Learning to surf is no easy task. Whether you’re taking lessons at our Sri Lanka surf camp or learning elsewhere, the road to riding your first wave is often riddled with wipeouts, embarrassments, and tiny frustrations. Despite all of that, no feeling in the world compares to riding your first wave. Here at our Sri Lanka surf camp, The Surfer Weligama, we pride ourselves on the skills of our expert surf instructors, who will be with you every step of the way during your learning process. To excel in surfing, you need a strong understanding of basic surf fundamentals and wave mechanics. So, whether you’re taking lessons at our Sri Lanka surf camp or elsewhere, keep reading for The Surfer Weligama’s 8 Beginner Surf Tips
At our Sri Lanka surf camp, surf lessons begin on the shore in the sand, not in the water. On the beach, our knowledgeable instructors will guide you through a lesson in wave mechanics, surf theory, and surf fundamentals. One of the first techniques you will learn is how to paddle effectively. Proper paddle technique begins with your positioning on the board. If you’re too far forward on the board, you’ll nosedive when trying to paddle into a wave. If you’re too close to the tail of the board, you’ll create unnecessary drag, which will allow waves to roll under you as you try to paddle into them. Find the sweet spot on your board with a little trial and error and try to remember the spot on the board using a point of reference, such as your head's position compared to the board’s logo.
The next step in achieving the proper paddle technique is to execute proper stroke form. To do this, reach one hand above your head (parallel to the water), and with a cupped hand dig into the water and pull your extend arm back towards you until it is perpendicular to your board point straight down underwater. Your stroke must stop when your arm is perpendicular to the board, if the stroke continues further back, your momentum will shift from forwards to downwards. During your surf lessons at our Sri Lanka surf camp, our instructors at will review proper paddle technique before you enter the water.
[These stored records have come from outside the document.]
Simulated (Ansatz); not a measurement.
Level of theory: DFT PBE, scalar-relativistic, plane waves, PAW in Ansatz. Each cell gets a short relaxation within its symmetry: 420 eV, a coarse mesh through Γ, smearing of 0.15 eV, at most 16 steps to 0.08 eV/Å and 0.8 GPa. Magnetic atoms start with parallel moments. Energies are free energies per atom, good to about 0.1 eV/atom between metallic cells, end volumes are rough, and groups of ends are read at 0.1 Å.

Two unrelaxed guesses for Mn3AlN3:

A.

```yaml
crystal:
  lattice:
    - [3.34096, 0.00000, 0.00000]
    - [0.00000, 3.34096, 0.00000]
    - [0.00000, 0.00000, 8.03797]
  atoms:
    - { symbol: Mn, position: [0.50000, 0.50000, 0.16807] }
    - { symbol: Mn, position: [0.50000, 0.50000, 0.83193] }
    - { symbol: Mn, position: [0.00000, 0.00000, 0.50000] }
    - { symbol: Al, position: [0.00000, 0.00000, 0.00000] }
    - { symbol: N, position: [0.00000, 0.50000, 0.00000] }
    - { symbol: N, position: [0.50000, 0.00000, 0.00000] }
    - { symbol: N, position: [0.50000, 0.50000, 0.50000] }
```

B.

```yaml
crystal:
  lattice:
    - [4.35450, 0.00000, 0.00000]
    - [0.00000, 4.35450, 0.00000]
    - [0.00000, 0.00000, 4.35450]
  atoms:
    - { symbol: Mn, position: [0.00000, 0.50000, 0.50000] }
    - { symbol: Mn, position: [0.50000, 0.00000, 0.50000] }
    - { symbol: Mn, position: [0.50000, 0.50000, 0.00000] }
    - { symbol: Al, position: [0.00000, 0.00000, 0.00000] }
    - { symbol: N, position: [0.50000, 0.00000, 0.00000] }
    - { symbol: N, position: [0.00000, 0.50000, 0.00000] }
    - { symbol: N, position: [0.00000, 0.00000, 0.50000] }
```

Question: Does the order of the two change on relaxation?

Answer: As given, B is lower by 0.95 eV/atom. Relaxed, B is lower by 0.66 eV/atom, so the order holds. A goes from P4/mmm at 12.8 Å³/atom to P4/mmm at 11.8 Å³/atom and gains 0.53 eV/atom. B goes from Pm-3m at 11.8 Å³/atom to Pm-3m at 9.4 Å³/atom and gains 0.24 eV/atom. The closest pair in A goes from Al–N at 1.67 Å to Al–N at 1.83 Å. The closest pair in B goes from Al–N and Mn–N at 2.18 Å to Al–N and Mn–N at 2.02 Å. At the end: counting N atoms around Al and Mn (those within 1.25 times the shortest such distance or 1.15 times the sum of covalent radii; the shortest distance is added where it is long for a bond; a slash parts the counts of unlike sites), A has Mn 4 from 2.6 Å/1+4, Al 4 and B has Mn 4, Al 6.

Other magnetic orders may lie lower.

Learning to pop up properly is vital to progressing as a surfer. If you want to learn new manoeuvres, ride shorter boards, and surf bigger waves, you’ll need to make sure your pop-up is flawless. New surfers are often tempted to “cheat” when they popup, by either grabbing the board’s rails or using a knee to help get to their feet. Both of these manoeuvres may work on exceptionally large, learning boards, but they will ultimately throw you off balance and cause problems in your surfing if they become habit., To pop up properly, place your hands flat on the board under your chest (like you’re doing a pushup), arch your back and raise your chest off the board as you feel the lift of the wave, and finally hop to your feet placing your feet slightly wider than shoulder-width. You should be in a low, athletic stance. Our surf instructors at our Sri Lanka surf camp will ensure that you’re popping up correctly on each wave.
Many beginner surfer struggle surfing on the face of the wave, and instead, end up riding towards the shore in the flats. A simple solution that we employ at our Sri Lanka surf camp is to turn and look the direction you wish to surf. In surfing, where your head and shoulders face, your hips and board will follow. So, when you paddle into a wave and popup, turn and look the direction you wish to ride.
In surfing, maintaining a low centre of gravity will ensure you stay on your board and keep momentum down the line. Many new surfers attempt to achieve a low centre of gravity by bending at the waist. This, ultimately, puts them off balance and reduces the amount of control they have over the board. Instead of bending at the waist, ride with a slight bend in the knees, in a low athletic stance. Our instructors at our Sri Lanka surf camp will review proper surf posture before your first lesson.
During your first few surf lessons at our Sri Lanka surf camp, you’ll surf on the inside, riding whitewater reforms. Eventually, as you progress, you’ll end up in the lineup. For new surfers, catching open-faced waves can present a new set of challenges. Many surfers try to paddle into waves on the shoulder, where the wave is smaller. Unfortunately, the shoulder of the wave lacks the steepness required to drop into a wave. The easiest place to take off on a wave is at the peak. The peak is the steepest part of the wave, where it first begins to break.
New surfers often want to abandoned longboards as soon as they ride their first clean wave. Downsizing your board too quickly will stunt your progression as a surfer. While shorter boards are more manoeuvrable, they are far less buoyant and stable than longboards. New surfers should stay on longboards, so they have the opportunity to learn wave mechanics, how to generate speed, and how to turn. The talented instructors at our Sri Lanka surf camp will be sure you’re riding the correct board for your skill level.
Even though learning to surf can be a long and often frustrating process, it should, above all, be fun! At our Sri Lanka surf camp, The Surfer Weligama, we make learning to surf as fun as humanly possible. Once you catch your first wave, you’ll forget about everything else and only worry about catching the next one. We can't wait to see you in the water!